In a major victory for Big Labor, the National Labor Relations Board ruled against McDonald's Corp. in a class action suit brought by union activists. The decision is also a potentially major rewrite of federal law regarding business franchising.

The case involved whether the corporation was actually an employer of all of the workers at its estimated 2,700 restaurants, including the estimated 80 percent that are privately-owned franchises.

McDonald's had held that it wasn't, which was the conventional understanding of how franchising works. That frustrated labor activists since it meant they couldn't try to organize the workers all once and would have to go restaurant by restaurant.

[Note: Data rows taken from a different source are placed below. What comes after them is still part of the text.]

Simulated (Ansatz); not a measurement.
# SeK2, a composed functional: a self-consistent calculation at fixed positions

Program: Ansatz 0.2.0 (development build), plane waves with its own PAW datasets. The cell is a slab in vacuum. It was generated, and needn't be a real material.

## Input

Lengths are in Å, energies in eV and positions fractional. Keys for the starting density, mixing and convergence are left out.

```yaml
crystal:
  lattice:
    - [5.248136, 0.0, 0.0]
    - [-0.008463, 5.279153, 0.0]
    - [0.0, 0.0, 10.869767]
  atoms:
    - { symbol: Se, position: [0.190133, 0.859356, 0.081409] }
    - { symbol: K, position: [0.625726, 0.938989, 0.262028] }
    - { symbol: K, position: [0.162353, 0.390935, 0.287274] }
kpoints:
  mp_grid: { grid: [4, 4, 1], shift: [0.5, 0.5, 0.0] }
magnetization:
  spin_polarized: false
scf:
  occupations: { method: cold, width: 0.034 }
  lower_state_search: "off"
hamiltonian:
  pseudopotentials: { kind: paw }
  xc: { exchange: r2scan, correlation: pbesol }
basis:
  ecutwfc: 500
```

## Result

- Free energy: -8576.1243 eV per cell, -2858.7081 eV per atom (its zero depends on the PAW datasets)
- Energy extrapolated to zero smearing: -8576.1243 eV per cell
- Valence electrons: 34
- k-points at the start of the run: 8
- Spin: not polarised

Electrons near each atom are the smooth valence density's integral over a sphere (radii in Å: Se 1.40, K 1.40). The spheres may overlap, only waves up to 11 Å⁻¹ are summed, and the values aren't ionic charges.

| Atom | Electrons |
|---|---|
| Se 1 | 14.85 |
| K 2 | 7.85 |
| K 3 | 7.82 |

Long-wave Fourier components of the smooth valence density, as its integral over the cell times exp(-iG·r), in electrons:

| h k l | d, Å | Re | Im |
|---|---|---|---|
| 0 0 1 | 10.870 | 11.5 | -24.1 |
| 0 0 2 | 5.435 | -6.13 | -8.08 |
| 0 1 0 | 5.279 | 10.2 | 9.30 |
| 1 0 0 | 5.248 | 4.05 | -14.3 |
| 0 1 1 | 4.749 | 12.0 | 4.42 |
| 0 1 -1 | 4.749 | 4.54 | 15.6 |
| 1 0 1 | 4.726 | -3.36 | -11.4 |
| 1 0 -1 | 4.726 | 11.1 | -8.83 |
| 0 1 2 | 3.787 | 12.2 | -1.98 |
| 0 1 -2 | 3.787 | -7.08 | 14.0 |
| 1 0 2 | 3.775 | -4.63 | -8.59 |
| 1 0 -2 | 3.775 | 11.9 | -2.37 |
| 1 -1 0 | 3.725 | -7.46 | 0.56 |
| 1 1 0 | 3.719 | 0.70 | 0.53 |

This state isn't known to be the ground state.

In a complaint to the NLRB by workers alleging retaliation for joining union-related activities between 2012 and 2014, they argued that the corporation should be included in the suit as a joint employer. In other words, they argued that all McDonald's franchise workers in reality had two bosses.

In a ruling released Tuesday, the NLRB's general counsel office agreed, according to an announcement from the nonprofit group Fast Food Forward. A related group, the Fast Food Workers Committee, had filed the complaint on behalf of the workers. Both groups are backed by the Service Employees International Union, one of the main groups seeking to unionize the corporation.

"As the federal governments determination shows, McDonald’s clearly uses its vast powers to control franchisees in just about every way possible," said Kendall Fells, organizing director of Fast Food Forward, president of the Fast Food Workers committee and a former SEIU organizer. "It's time the company put those same powers to work to do something about the fact that its workers are living in poverty."

A McDonald's Corporation spokeswoman confirmed the ruling and said the company will continue to legally fight it "in the appropriate forum."

"McDonald's does not direct or co-determine the hiring, termination, wages, hours, or any other essential terms and conditions of employment of our franchisees' employees – which are the well-established criteria governing the definition of a 'joint employer,'" said Heather Smedstad, McDonald's senior vice president for human resources.

The case will both make it easier for the corporation to be sued over labor disputes and make it easier for unions attempting to unionize the fast food chain by giving it a single target. SEIU already has an extensive media pressure campaign against McDonald's, calling on it to pay its workers a minimum $15 hourly wage.

The case is potentially much broader though since it may create a precedent that would apply to all franchised businesses. Steve Caldeira, president of the International Franchise Association, said 770,000 businesses employing one out of every eight U.S. workers could be affected.

"This legal opinion would upend years of federal and state legal precedent and threaten the sanctity of hundreds of thousands of contracts between franchisees and franchisors, a bedrock principle of the rule of law," Caldeira wrote.

McDonald's Smedstad echoed that concern: "McDonald’s, as well as every other company involved in franchising, relies on these existing rules."